13 Aug 2013

Using the Reactor Processor for High-Performance TCP

First, a disclaimer: the all-new Reactor framework is still under heavy development, but it already provides a very promising basement for applications and libraries that need high throughput and low latency. We at Couchbase aim to provide the highest throughput at the lowest latency, so it is very critical to build upon an infrastructure that can provide it. Current, we are performing early investigations for a possible “next generation Java SDK” and Reactor seems very promising so far.

This blog post shows you how to quickly set up a Processor (we’ll see in a minute what that is) that dispatches requests to Consumers (also a very common term in Reactor). In our case, the Consumer is actually a TCP socket. Please note that the actual numbers, while impressive, can’t be used for real world measurements. What you’ll see here is a raw throughput test to define a baseline what can be expected under ideal conditions. We are also using localhost here to avoid network latency (which is the bottleneck for most network applications).

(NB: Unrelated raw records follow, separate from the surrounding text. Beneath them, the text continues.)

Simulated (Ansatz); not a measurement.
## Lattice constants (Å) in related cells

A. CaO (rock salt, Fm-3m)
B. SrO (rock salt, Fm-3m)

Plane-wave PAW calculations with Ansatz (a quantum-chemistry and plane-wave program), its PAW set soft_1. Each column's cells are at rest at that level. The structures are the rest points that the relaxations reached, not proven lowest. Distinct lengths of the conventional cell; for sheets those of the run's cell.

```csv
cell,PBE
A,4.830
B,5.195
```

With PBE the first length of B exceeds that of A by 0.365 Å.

I’m going to use a Couchbase server as an endpoint, but feel free to use whatever you want instead. The whole API is very generic and the consumers can be exchanged easily.

Setup

Before we can get started, all we need to do is include the reactor-tcp artifact from maven. Now you can do this through gradle, maven, ivy or what you want, but at this point, I would recommend you to check out the reactor project directly from github and build it on your own, so you’ll have the latest and greatest code in your local repository:

$ git clone https://github.com/reactor/reactor.git
$ cd reactor
$ ./gradlew install

This will download and install everything you need. The next step is to create a maven or gradle project in your IDE, but I’ll leave that part up to the reader. The maven dependency you need to include is:

<dependency>
    <groupId>org.projectreactor</groupId>
    <artifactId>reactor-tcp</artifactId>
    <version>1.0.0.BUILD-SNAPSHOT</version>
</dependency>

Or, for all gradle folks:

dependencies {
    compile 'org.projectreactor:reactor-tcp:1.0.0.BUILD-SNAPSHOT'
}

The Processor

Now, let’s get to some actual code. The Processor is a very lightweight abstraction over the LMAX Disruptor a high performant RingBuffer. A RingBuffer provides much better characteristics than a normal Queue, and the Disruptor is heavily optimized for dispatching tasks in the nanosecond area (which means millions of operations per second). I recommend you to read this paper and also check out talks by Martin Thompson if you are interested.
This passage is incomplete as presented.